For about 15 years now I’ve been participating in an annual survey run by the Asahi Glass Foundation on “Environmental Problems and the Survival of Mankind.” The foundation polls “environmentally conscious experts in the private and public sectors around the world” for their opinions about the ultimate survivability of humankind in the face of environmental threats.
From the responses, Asahi comes up with a “Doomsday clock” analogous to the famous one maintained by the Bulletin of the Atomic Scientists that measures the threat of global nuclear weapons disaster. The Bulletin’s clock is currently set at five minutes to midnight.The Asahi questionnaire asks:
“To what extent do you feel that the current deterioration of the global environment has created a crisis that will affect the continuance of the human race? Write a time within the range 0:01 to 12:00 corresponding to the extent of your concern.”
In keeping with slower pace of environmental deterioration than nuclear holocaust, I suppose, the respondents to the Asahi survey say collectively that it’s about 9:31. In 1992, when the survey was first taken, respondents put the time at 7:49. The clock has fluctuated in terms of its optimism since then, but has gradually gotten later and later.
Since I’m not an expert in much of anything, it’s unclear to me how I was selected to participate in this annual exercise. I got an early questionnaire from the foundation when I was the environment writer for a daily newspaper. I filled it out, returned it, and they’ve been including me in their mailing list ever since.

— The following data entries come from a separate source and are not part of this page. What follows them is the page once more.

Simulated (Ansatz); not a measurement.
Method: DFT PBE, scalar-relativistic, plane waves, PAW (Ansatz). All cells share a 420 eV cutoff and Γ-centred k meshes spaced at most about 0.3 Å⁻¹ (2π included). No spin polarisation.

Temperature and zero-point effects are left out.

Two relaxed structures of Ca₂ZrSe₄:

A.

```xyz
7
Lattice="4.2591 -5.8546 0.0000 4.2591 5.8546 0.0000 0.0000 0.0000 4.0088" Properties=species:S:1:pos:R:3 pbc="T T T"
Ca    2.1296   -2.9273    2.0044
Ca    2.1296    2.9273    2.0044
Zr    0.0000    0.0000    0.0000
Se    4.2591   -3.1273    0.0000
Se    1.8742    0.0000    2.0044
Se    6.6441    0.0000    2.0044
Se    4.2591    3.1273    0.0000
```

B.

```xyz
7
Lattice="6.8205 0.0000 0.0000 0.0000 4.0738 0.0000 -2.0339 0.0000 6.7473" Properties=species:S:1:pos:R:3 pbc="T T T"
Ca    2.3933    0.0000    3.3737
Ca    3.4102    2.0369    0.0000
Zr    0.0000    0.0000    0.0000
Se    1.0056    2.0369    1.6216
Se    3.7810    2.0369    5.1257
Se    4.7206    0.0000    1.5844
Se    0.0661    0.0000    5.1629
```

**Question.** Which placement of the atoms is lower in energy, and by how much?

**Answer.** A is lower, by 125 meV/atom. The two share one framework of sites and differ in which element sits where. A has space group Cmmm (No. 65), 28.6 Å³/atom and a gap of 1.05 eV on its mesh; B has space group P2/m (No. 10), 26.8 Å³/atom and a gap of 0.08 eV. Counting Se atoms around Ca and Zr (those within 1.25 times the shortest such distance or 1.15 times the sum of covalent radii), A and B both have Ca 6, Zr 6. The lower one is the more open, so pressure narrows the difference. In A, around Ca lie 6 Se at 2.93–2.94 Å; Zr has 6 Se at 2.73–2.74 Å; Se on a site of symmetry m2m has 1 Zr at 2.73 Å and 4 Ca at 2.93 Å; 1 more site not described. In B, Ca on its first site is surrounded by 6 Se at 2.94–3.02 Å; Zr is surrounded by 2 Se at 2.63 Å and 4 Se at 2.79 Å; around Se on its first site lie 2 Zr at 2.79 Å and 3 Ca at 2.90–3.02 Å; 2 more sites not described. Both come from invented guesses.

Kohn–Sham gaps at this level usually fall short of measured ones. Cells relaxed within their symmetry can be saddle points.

I’m not the typical respondent, though. Most of them have long titles: “Professor, Russian Academy of Science, Far Eastern Branch, Economic Research Service”; “Ministry for Foreign Affairs, Austria”; “Parks and Wildlife Management Authority, Zimbabwe.” The survey is not a random one, either, being top heavy with scientists and government officials from Japan, lots of people from China and elsewhere in the Far East.
But within those constraints, the survey has some interesting things to say. These are people who work with these issues every day. The largest perceived problem, regardless of the geographic region of the respondent, is global warming. Second largest is “deforestation, desertification and loss of biodiversity.” Between 2002 and 2007, perceived progress in global warming was actually worse, meaning that the experts don’t think that enough is being done.
Global warming was the focal issue of the 2006 survey. The theme that runs through it like a coalescing ribbon is one of fairness. By a wide margin, respondents believed that developing countries should meed tough greenhouse gas standards, but that developed countries should provide financial and technical support to achieve these goals. How to achieve them sees less of a consensus, however, About equal numbers of respondents — 32 percent –want to create and economic structure that assigns a value to carbon, versus creating “reduction objectives within a framework like the Kyoto Protocol,” which can bee seen as a call for more traditional regulation as opposed to market based mechanisms. The most likely road to these changes are to “promote transition to low carbon technologies.”
Most studies of the economic future of alternative energy resources show a strong reliance on wind power. But except for the U.S. and Western Europe, experts from most of the regions of the world seem to think that solar power is the most realistic source of energy to replace to carbon based fuels.